# Framework to implement `sched_ext` schedulers running in user-space
`scx_rustland_core` is a Rust framework designed to facilitate the
implementation of user-space schedulers based on the Linux kernel `sched_ext`
feature.
`sched_ext` allows to dynamic load and execute custom schedulers in the kernel,
leveraging BPF to manage scheduling policies.
This crate provides an abstraction layer for `sched_ext`, enabling developers
to write schedulers in Rust without dealing with low-level kernel or BPF
details.
## Features
- **Generic BPF Abstraction**: Interact with BPF components using a high-level Rust API.
- **Task Scheduling**: Enqueue and dispatch tasks using provided methods.
- **CPU Selection**: Select idle CPUs for task execution with a preference for reusing previous CPUs.
- **Time slice**: Assign a specific time slice on a per-task basis.
- **Performance Reporting**: Access internal scheduling statistics.
## API
### `BpfScheduler`
The `BpfScheduler` struct is the core interface for interacting with the BPF
component.
- **Initialization**:
- `BpfScheduler::init` registers and initializes the BPF component.
- **Task Management**:
- `dequeue_task()`: Retrieve tasks that need to be scheduled.

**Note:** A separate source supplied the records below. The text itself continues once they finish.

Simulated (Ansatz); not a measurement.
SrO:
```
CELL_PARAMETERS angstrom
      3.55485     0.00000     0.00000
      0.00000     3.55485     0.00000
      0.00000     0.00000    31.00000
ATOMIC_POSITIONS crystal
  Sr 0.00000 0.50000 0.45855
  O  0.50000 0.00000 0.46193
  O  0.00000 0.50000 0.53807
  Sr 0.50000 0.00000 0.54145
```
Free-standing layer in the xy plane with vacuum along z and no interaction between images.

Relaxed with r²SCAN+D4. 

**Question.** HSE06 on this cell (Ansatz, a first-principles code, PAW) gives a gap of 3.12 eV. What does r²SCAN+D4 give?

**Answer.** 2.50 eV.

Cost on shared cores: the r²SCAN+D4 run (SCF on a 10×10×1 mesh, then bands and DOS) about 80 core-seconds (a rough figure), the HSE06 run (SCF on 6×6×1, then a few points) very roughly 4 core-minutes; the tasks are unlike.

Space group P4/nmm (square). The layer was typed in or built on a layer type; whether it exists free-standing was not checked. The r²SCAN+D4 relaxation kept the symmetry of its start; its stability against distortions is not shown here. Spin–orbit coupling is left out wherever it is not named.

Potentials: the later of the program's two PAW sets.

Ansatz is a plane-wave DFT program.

- `dispatch_task(task: &DispatchedTask)`: Dispatch tasks to specific CPUs.
- `select_cpu(pid: i32, prev_cpu: i32, flags: u64)`: Select an idle CPU for a task.
- **Completion Notification**:
- `notify_complete(nr_pending: u64)` reports the number of pending tasks to the BPF component.
## Getting Started
- **Installation**:
- Add `scx_rustland_core` to your `Cargo.toml` dependencies.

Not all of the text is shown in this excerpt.